A new urban furniture solution could store bicycles and shade benches with clean design. California startup Bike Arc could raise awareness about eco friendly practices with a number of attractive styles-- as well as protect bikes in areas with harmful weather.
Designed by Jeff Selzer and Joseph Bellomo, the original concept (the Tube Arc) achieved its goal of fitting 20 bicycles in a parking space-sized area. The company's work all seems reminiscent of a futurist elephant graveyard -- with steel ribs jutting forth from sidewalks.
Arc shapes appear to have inspired all designs. The Umbrella Arc holds 8 bikes in a blossom shaped unit, looking more like metal trees lining a sidewalk than a storage rack.
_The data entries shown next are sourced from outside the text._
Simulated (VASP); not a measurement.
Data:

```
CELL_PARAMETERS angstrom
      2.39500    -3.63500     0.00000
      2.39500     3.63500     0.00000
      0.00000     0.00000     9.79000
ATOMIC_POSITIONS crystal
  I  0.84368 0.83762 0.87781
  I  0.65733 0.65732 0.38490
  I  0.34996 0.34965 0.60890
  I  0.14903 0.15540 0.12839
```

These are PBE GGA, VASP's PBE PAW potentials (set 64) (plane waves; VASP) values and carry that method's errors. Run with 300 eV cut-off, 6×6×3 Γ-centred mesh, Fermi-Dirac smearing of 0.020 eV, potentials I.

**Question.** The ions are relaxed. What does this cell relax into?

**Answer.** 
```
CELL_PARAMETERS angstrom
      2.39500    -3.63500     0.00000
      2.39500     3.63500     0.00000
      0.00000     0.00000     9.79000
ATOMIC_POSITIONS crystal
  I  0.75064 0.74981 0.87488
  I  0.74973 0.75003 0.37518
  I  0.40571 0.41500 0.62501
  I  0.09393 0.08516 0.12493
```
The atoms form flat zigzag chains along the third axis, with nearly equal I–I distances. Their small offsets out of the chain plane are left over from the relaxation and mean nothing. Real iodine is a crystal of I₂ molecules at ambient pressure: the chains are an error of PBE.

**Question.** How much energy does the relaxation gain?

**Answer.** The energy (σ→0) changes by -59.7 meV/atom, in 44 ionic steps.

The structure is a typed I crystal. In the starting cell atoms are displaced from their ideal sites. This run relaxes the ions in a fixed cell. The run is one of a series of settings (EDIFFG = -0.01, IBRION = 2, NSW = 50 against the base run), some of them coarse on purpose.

Bike Arc is also working on an affordable housing solution with the same simple curve. The first House Arc prototypes will be in Hawaii and are expected to be completed this year.
Manhattan once had at least one set of payphones per city block— with those mostly gone thanks to cellular options, maybe that new found real estate could be taken advantage of by these slim units.
Another Bike Arc modular bike park system is the Bus Arc, which stores bikes and also will protect bus riders as they wait. The systems locks the rear wheel, leaving it up to the user to lock the front wheel to the frame— the design, however, allows for multiple points to secure wheel and frame alike.
According to the public relations firm that represents Bike Arc, the company is constantly developing new Bike Arc concepts, "including the use of more affordable materials and photovoltaic technology."
When I bought my last bicycle, I spent a good taping and scuffing it up to dissuade would-be thieves. If architecture like the Bike Arc series makes it into public spaces, I might not have to work so hard with the next bike -- though I doubt I'll be leaving my seat on.